Heart rate monitor; is it for you?

By: Falon Sweeney

Could wearing a heart rate monitor take your workout to the next level?

Whether you’ve taken only a few spin classes or you’ve logged some serious hours in the saddle, you’ve undoubtedly realized much of what a spin workout has to offer—it’s a great alternative to high-impact exercises like running, you love having the ability to tailor the workout to your own personal needs, and you end each class drenched in sweat. The list goes on. But do you ever wonder at what point your body goes from working hard to hardly working? For some of us, using our rate of perceived exertion (the scale used to approximate how hard you’re working) to measure our sweat is good enough. But for others who are seeking to know more about their body’s performance, a great option is to wear a heart rate monitor.

After I had been spinning consistently for a few months, I got to the point where I wanted to take the guesswork my workouts. One thing was for certain—I’d sweat like a dog—but I wanted to know what part of the ride worked me the hardest. Was it the hills, sprints, or jumps, or did they work me all the same? I also wanted to know my physical limits so that I could better decipher whether it was it my mind or my body craving during that final sprint set. Bottom line, I wanted to know how hard I was working so that I could push my workout to the next level and get as much out of my sixty minutes in saddle as I could. What’s more, I’m a skeptic—I never trust readings on cardio machines or the average calories burned for any activity. I needed something to quantify my results while improving my fitness. After doing a fair amount of research, I decided on the Polar FT4. I wanted something simple and easy to use that would give me an accurate reading of my heart rate and calories burned. I’ve worn it during nearly all of my workouts for five months and counting and I can honestly say it is one of the best fitness investments I’ve made.

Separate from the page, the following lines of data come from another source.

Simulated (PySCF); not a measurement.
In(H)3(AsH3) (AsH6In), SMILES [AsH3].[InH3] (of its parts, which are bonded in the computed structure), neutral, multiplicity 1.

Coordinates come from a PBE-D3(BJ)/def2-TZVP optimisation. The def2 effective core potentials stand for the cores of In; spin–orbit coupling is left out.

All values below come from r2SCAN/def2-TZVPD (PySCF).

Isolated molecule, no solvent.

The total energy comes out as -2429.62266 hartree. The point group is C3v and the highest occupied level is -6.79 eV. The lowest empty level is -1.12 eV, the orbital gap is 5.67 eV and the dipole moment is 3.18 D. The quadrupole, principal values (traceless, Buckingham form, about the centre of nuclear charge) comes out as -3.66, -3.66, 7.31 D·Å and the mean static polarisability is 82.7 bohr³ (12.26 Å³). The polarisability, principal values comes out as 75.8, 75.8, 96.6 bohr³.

Of course, wearing a heart rate monitor is only one way to improve your personal fitness, as it keeps you in the know about your body during a workout. Improvement is difficult to quantify and can only truly be measured by the way you feel physically and mentally. So heart rate monitor or not, do continue to challenge yourself and keep your intensity moving with the flow of the class and the beat of the music. Remember that it’s not only about a little number on your wrist, but how far you’ve come since yesterday.